Hiking the Aggregate of Civilization
True, woodland paths are lovely this time of year, with their overarching greenery, their jutting rocks and their rooted, earthen steps, but if you’ve never hiked a 60-block stretch through the concrete canyons of New York, you just don’t know the whole story when it comes to the joy of walking.
Rarely are sidewalks shown to better advantage than in New York City. They are broad, they are wide, they are thronged with people going somewhere. An elastic energy bounds over the pavement, with its high-hipped curbs and its deep-cut ramps. Our sidewalks are accessible, firm and flat.
Under my own locomotion and of my own volition, I can go from here to there without mechanical intervention. How lucky I am to have legs! How lucky to have feet that bend at the ankle, that roll and flip the concrete backward at each big toe. I could practically sprint! How lucky I am to have vigor in the calf and stretch at the hip, and a sidewalk that pushes my comfort-soles onward!
The aggregate flashes sparkles into my eyes, minuscule doorways to another world: mica, burnt lime and siliceous rock. How now, concrete? How mixed, chert? How lay you, diatomite? In centuries past, it was all muck, horse-reek and piss. Then Georges-Eugene Haussmann rebuilt Paris with sewers and sidewalks, broad avenues where the bourgeoisie strolled to see and be seen – circa 1855. Then came the City Beautiful movement; the White City at the 1893 Chicago World’s Fair. Wall Street took note. Sidewalks were a health-driven socio-economic political event.
Today, I’ve read, there are more than 50 million miles of sidewalks in cities around the world, which if stretched out, would circle the globe nearly 2,000 times
“Oh, I’ll just walk,” voices the insouciant New Yorker, going a mile by foot, a mere 20 blocks, unthinkable in the grassy suburb with its empty residential walkways; unthinkable upon the rural road, where dog walkers dodge the impetuous cars.
Walking the city streets is a never-ending riot of color, of black and silver buildings flung up like so many high kicks, of bobbing faces, sleek fashions, snatches of conversation, of store fronts and avenues deckled with every imaginable trade. My image wavers across the windows, shipping the hats and the shoes, shadowing the clerks and the tellers, the costly necklace, the imported rugs, and the dishes of many colors.

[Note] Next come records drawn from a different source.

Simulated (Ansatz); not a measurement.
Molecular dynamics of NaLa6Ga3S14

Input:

I am reminded of how lucky we are to live in a place unravaged by bombs; free to walk unmolested by the state. In the year 2000 BCE, the ancient Turks built something as simple as a sidewalk. The Roman Empire gave Europeans semitas, paved walkways. Not so hard to build; really just a state of mind, an attitude. A culture. Then came the crashing invasion of our barbaric ancestors, 5th Century CE, who destroyed the Roman Empire, plunged Europe into the Dark Ages, and left us wallowing in the muck for another 1300 years.
How lucky we are, I think, to have sidewalks.